Notre Dame Football Program Sets High Standards
In terms of success – both in sports and life - it’s difficult to beat Notre Dame head coach Brian Kelly this season.
In his third year at the helm of the legendary Fighting Irish football team, Kelly has led the team back to glory for the first time since the 1990s. He’s also built a team known for student achievement.
The Fighting Irish finished the regular college season 12–0, including wins over Michigan, Stanford and Oklahoma. By November, the team reached the top spot in the college football polls – the first time Notre Dame has been #1 since 1993.
Kelly won the Associated Press Coach of the Year award in December.
Notre Dame’s season culminates tonight when the Fighting Irish take on the Alabama Crimson Tide for the national championship at Sun Life Stadium in Miami, Fla.
Kelly’s road to the championship game provides lessons for students and business leaders – or anyone facing a challenge – in commitment and dedication, as well as having a strategy and executing it properly.
Notre Dame’s success also proves the value of emphasizing the “student” part of student-athlete – making the Fighting Irish football team the first team ever to rank first in football and first in student graduation rate (a whopping 97%).
Challenges Faced by Kelly When He Arrived at Notre Dame
Kelly arrived at South Bend, Ind., in 2009. He already had enjoyed a solid collegiate coaching career. He coached three seasons at the University of Cincinnati and led the team to a 34-6 record and two Big East Conference championships. He had previously won a Mid-American Conference Championship in 2006 as head coach of Central Michigan University’s football team.
Still, Notre Dame was a step up in terms of prestige. And he faced challenges. According to the University of Notre Dame Website, his challenges included:
Shoring up a defense that ranked 86th in the nation in yards allowed per game.
Improve the team’s mental and physical stamina – they were having difficulty winning games late in the season.
Cut down on sloppy play that led to the team losing games that they were leading at half-time.
Turning Around a Struggling Team
Kelly immediately turned around the defense. In his first two years, he focused on improvement to the defensive squad and oversaw a unit that was one of only 13 in all college football that gave up less than 21 points per game.
Overall, Kelly created success at Notre Dame in his first two years – to a point. Both teams finished 8-5 and made bowl appearances: a victory over Miami in the Sun Bowl in 2010, and a loss to Florida State University in the Champs Sports Bowl to end the 2011 season. Kelly was the first Fighting Irish coach to win a bowl game in his first season.
Not only did the defense improve, the Fighting Irish record when leading at half-time soared to 15-3. The team also has lost only one game in November since Kelly took over, a vast improvement.A New Focus on the Players
At the outset of the 2012, Kelly returned to being more hands-on in coaching his team. Also, to improve the stamina of his squad, he elevated the strength and conditioning coach to a higher position within the organization.
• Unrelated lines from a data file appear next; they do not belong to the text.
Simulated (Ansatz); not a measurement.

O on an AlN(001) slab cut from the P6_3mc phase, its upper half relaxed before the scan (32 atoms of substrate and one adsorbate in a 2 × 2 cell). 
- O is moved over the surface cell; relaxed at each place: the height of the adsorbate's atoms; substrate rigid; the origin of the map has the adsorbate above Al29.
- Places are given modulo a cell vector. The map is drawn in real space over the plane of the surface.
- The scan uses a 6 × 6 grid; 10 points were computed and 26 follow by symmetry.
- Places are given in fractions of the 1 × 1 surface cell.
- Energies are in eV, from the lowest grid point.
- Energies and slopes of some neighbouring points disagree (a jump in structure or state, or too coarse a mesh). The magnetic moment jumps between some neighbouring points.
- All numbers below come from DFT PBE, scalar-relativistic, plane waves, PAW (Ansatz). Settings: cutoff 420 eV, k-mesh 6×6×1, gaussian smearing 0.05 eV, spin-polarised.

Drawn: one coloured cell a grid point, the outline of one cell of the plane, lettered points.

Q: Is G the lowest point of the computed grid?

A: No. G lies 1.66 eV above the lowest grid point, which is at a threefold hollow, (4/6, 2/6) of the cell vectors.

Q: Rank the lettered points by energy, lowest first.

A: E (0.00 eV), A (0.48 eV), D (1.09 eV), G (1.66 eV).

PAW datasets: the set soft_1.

Kelly himself spent more time with the players and learned their strengths and weaknesses. He also emphasized academics, something that has been as much a tradition at Notre Dame as the football itself. Overall, the Fighting Irish athletes have a 99% graduation rate, with the football team at 97%.
Those are incredible numbers, particularly considering the atmosphere at other programs and also a Tweet in the fall of 2012 from an Ohio State University quarterback, Cardale Jones, who questioned whether football players should have to attend classes at all. He called classes “pointless.”
Notre Dame’s graduation rate put the school at No. 1 both in the football polls and in graduation rates. That has never happened before.
The school achieved that goal by setting high standards within the university for graduation rates, standards that exceed those required by the BCS and their conference. Part of the success comes from Kelly’s effective leadership and focus on winning.
Both Kelly and Notre Dame have a well-deserved reputation for caring about players beyond what they achieve on the field.